Dr. Biglan raises two issues (Biglan 2014); the first concerns the precision of the taxonomy and the second, its predictive utility. The taxonomy is, as yet, untested beyond the case study reported in the article, so reliable coding of the proposed functional types is not yet available. There is precedent for reliable coding of the content of complex interventions in the assessment of behavior change techniques (Abraham and Michie 2008), and this approach offers promise for the coding and assessment of the content and efficacy of the different functional types of prevention.

Alongside this approach, I would also venture that the predictive utility of the functional taxonomy could be informed by a re-appraisal of the major theories underlying many prevention interventions. In a separate article (Foxcroft in press), I have argued that a theoretical perspective that deserves much more attention within the prevention science community is the idea that objects in the environment largely trigger behavior, and that cognitive aspects (e.g., attitudes/intentions) are mostly secondary to behavior that emerges from the transaction between an individual and their environment. Simply put, the notion that “brain follows behavior” (Marsh et al. 2009) is arguably a more compelling basis for prevention science and action, undermining cherished theories that specify attitudes and intentions as the proximal determinant of behavior (Sniehotta et al. 2014).

One leading contemporary theorist has proposed that behavior typically results from “action-oriented predictive processing” (Clark 2013); essentially, the idea is that individuals respond instinctively and automatically to their environment, without any higher-level cognitive mediation of action. The exception to this typical pattern occurs when action, or opportunities for action, within a particular environmental context is not consistent with prior expectations in which case individuals are motivated to change their behavior or their expectations to reduce this inconsistency. Daniel Dennett (2013) has linked this theory to the Umwelt concept and to Gibson’s (1979) notion of affordances.

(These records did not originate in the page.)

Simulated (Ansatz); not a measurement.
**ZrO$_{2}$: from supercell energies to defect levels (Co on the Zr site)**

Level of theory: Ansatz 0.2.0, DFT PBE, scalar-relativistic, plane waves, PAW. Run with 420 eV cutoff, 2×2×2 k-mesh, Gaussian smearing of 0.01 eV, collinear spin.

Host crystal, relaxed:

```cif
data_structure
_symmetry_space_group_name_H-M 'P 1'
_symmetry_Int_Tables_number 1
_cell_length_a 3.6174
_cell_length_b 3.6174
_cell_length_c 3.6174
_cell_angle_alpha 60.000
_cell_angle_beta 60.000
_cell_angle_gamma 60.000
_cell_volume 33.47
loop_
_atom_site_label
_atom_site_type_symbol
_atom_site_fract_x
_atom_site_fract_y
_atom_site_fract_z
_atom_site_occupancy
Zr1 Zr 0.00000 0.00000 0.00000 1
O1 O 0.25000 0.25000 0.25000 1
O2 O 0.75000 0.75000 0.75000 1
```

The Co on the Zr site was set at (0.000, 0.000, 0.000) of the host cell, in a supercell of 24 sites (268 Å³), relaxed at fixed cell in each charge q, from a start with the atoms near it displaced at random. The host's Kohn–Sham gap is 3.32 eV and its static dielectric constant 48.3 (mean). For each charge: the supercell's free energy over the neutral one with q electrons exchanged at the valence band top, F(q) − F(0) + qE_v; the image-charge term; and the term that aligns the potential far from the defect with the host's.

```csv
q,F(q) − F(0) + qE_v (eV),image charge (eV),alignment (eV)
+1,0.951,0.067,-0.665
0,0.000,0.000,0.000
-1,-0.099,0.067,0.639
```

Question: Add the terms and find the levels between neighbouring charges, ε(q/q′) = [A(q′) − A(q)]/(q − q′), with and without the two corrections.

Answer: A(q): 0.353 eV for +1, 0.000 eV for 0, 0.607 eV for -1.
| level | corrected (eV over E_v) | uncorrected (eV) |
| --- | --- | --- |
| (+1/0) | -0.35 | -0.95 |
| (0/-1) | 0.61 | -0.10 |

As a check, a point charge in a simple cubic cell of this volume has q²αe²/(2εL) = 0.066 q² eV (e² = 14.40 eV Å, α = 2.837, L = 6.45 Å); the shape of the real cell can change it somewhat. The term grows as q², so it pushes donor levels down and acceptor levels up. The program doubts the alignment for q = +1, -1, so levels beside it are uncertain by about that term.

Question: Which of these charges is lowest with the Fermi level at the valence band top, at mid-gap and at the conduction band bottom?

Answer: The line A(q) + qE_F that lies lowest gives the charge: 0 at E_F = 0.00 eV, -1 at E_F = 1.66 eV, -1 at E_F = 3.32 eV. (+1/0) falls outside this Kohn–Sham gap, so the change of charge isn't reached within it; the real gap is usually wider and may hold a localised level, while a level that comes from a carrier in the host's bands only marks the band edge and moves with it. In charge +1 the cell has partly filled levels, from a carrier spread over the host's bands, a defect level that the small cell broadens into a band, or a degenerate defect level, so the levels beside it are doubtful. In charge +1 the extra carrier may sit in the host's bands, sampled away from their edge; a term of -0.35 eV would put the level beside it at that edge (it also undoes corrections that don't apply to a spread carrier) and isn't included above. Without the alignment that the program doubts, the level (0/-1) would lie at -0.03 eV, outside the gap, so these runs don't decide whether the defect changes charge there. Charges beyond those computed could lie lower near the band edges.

Importantly, for the proposed functional types of prevention, there is a clear “action-oriented predictive processing” theoretical link to be made between (1) environmental context and environmental prevention, where limiting opportunities for action can lead to changes in behavior and consequent changes in attitudes, norms, values, habits, etc.; and (2) prior expectations and developmental prevention, where attitudes, norms, values, habits, etc. are internalized over months and years of socialization and make a significant contribution to prior expectations. By contrast, it is not clear how informational prevention, with a focus on changing knowledge and awareness, can have a direct and strong impact on risk behavior that is determined by largely automatic, unconscious, action-oriented predictive processing.

With this theoretical re-appraisal in mind, I have predicted (Foxcroft in press) that strong environmental prevention interventions are generally more effective than developmental prevention which, in turn, is generally more effective than informational prevention. This prediction assumes that implementation or enforcement of prevention interventions across all functional types is equally robust. Moreover, within each functional type, there will be interventions that are more or less effective (see Foxcroft in press for details).

I am grateful to Drs. Burkhart and Biglan, and to the Editors of Prevention Science, for the opportunity to communicate and reflect on these ideas. I hope this is the beginning of an ongoing discussion that improves our conceptualization and understanding of effective prevention.